The term, machine learning dates back to a 1959 article by Arthur Samuel, in which he posited: “Programming computers to learn from experience should eventually eliminate the need for much of this detailed programming effort.” The hope was that data alone could be used to develop models, rather than relying on fixed rules or theory.
Aurélien Géron highlighted this in 2017, stating “Machine learning is the science (and art) of programming computers so they can learn from data.” Both definitions frame machine learning as a data-driven discipline, training computers to learn through observation and experience, instead of rigid pre-programming. Machine learning’s reliance on data reveals one of its most pressing challenges: sensitive data, inaccurate data, biased data, noisy data, and irrelevant data lead to poor and risky outcomes.
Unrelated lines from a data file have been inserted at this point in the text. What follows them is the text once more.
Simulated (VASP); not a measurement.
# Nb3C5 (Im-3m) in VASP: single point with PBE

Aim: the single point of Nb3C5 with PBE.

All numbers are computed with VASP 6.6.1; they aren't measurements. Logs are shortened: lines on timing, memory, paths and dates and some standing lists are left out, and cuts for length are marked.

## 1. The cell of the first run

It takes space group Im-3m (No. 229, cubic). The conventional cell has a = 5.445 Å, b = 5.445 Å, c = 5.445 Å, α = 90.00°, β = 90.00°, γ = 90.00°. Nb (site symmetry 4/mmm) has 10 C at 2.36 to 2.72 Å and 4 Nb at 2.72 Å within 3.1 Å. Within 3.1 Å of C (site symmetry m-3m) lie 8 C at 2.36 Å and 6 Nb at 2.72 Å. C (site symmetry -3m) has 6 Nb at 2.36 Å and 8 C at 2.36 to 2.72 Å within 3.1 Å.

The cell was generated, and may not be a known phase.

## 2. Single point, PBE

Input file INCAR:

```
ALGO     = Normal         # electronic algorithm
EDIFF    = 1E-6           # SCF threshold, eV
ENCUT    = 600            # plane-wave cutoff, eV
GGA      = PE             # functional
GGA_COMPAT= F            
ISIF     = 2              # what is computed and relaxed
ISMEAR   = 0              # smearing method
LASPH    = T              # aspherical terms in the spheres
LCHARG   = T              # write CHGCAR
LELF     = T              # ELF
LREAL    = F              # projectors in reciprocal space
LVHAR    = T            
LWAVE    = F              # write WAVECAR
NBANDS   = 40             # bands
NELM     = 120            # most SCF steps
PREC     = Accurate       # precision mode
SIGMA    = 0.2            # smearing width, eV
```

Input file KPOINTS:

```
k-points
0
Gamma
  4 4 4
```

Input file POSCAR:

Dr. Joseph Regensburger, the VP of Research at Immuta, the Automated Data Governance company, recently spoke DATAVERSITY® about the difficulties and challenges faced by organizations trying to come to terms with these technologies. He originally came to Data Science by way of his work in experimental particle physics. He joined Immuta because of the solutions they offered. During the interview he remarked that:
“The industry is moving in the direction of productionizing machine learning organizations are going to have to address the areas that have been short-changed somewhat: around privacy, around whether or not correlations can be generalized, and around fairness. Those are the sorts of challenges I see people are struggling with.”
Basic Types of Machine Learning
There are four basic kinds of ML algorithms: reinforcement, unsupervised, semi-supervised, and supervised.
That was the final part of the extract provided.